Fiends2

Guide to Hell (1999)

If A Paladin in Hell was the crack in the dam, Chris Pramas’ Guide to Hell (1999) was the flood. This sourcebook for second edition D&D (weirdly printed using the generic AD&D trade dress) dispenses with Planescape’s coyness about Hell. Within is an elaborate examination of Hell’s history (or, at least, one version of it), its hierarchy and, at last, details on the Lords of the Nine themselves. This basic format would be used, to varying degrees, at least three more times in sourcebooks dealing with fiends in future editions.

As with A Paladin in Hell, the Guide seems to recognize Hell’s diminished role in D&D and explain it with an elaborate infernal civil war. A meta-plot for Hell (as well as the Abyss and the endless war between the two) had been formulating for years, but Guide to Hell is the first attempt to collect and reconcile all the different takes on D&D’s infernal regions throughout its history.

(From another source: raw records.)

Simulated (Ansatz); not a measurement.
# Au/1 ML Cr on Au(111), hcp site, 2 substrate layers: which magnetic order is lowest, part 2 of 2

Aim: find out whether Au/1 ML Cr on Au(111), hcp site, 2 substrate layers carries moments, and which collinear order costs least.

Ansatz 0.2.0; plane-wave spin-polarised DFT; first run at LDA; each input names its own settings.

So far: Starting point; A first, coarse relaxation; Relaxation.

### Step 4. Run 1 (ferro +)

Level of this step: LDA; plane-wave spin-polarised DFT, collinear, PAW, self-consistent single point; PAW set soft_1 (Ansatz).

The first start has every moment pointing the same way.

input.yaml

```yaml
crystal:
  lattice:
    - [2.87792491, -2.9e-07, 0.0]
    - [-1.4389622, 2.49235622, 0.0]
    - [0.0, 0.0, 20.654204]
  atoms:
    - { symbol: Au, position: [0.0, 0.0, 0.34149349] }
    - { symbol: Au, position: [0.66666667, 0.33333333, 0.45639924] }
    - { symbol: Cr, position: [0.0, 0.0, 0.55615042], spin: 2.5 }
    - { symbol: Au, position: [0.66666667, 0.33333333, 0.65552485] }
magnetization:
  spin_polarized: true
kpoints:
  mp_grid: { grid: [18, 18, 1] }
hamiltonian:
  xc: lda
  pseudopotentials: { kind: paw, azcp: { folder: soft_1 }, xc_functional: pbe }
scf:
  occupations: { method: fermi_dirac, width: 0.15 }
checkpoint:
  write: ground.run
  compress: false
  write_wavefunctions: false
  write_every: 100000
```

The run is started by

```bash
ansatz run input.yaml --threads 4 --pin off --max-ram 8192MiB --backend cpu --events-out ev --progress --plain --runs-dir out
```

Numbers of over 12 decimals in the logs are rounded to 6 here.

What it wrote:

Thus, we have a narrative justification to remove some of the (admittedly interchangeable) archdevils of 1E (Geryon, Moloch and, to an extent, Belial) and explain why they were replaced. Now we have Belial’s daughter running things on the fourth, a prince trapped in ice somehow ruling the fifth and a powerful hag on the sixth. (Colin McComb laid out this new set of nine in Dragon Magazine 223, in 1995, but in that bashful Planescape way that tried to pretend that most of them weren’t the archdevils from 1E).

There is some good material here and Guide makes an admirable attempt to return Hell to something resembling the status quo established by Ed Greenwood in his series of classic articles on the Nine Hells (Dragon 75, 76 and 91). It doesn’t entirely work for me, but I truly love Pramas for trying.